Underscoring the predetermined outcome of the trial, Hussein’s co-defendant and former intelligence chief Barzan Ibrahim al-Tikriti interjected: “Why don’t you just execute us?”

The strategy of the court’s American minders is transparent: to exploit the emotional impact of first-hand accounts of torture and murder to drown out all other questions surrounding the case. Trial judge Rizgar Mohammad Amin allowed defence lawyers only a quarter of an hour to challenge the legitimacy of the court, and then only after the defence team walked out in protest.

Hussein and his co-defendants have been charged over the murder of 148 men and teenage boys from the predominantly Shiite town of Dujail in 1982. The killings took place in the wake of an assassination attempt on Hussein by members of the Da’wa Party in the midst of the Iran-Iraq war.

The choice of the Dujail massacre was deliberate. Not only did it suit the political needs of the Da’wa Party, now a prominent part of the US puppet regime in Baghdad, but, from Washington’s standpoint, had no obvious connection to the US administration of the day. From the outset, the Bush administration has been concerned to prevent Hussein from using the trial, as former Yugoslav president Slobodan Milosevic has done, to establish US complicity in the crimes of the Baathist regime, such as the gassing of Kurds in Hallabja in 1988.

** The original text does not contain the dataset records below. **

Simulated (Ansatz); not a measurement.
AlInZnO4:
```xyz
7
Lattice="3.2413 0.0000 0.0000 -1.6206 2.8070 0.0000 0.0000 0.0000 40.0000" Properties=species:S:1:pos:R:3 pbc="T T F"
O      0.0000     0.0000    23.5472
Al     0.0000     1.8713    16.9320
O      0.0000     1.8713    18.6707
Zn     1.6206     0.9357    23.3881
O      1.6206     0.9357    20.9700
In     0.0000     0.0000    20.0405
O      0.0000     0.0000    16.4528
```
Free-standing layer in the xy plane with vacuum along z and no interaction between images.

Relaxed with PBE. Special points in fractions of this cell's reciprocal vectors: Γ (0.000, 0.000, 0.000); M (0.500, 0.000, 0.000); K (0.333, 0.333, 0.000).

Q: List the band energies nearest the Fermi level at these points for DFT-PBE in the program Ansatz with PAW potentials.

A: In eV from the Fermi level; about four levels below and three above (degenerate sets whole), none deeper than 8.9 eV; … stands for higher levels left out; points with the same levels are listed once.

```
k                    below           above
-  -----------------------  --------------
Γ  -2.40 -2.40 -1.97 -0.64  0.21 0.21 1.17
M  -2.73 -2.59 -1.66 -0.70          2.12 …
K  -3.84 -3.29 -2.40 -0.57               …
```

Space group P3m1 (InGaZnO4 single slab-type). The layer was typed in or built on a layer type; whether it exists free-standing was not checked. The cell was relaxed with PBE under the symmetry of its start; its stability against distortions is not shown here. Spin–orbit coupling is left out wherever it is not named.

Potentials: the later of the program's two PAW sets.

Predictably, the media in Iraq and internationally has focussed attention on the harrowing accounts of the survivors of the Dujail massacre. Men, women and children were rounded up and held for months and years, tortured and in some cases killed. The witnesses, most of whom spoke with their voices electronically disguised from behind a curtain, provided gruesome details of their ordeals.

From a legal standpoint, however, none of the witnesses has made any direct connection to Hussein or the other accused. One man, who claimed that intelligence chief Ibrahim was present during torture sessions, had to admit that he was blindfolded at the time. Ibrahim flatly denied any involvement declaring: “I am not a jailer, I am a political official.”

Coaxing “Witness A” to implicate the accused, one of the judges asked: “Who is your complaint against?” The woman first replied “Saddam”, then “the entire regime” and later added: “The president [Hussein] doesn’t know anything about this, he wasn’t paying attention and he should not be responsible for everything.” Even the media had to acknowledge that much of the testimony was rambling and incoherent.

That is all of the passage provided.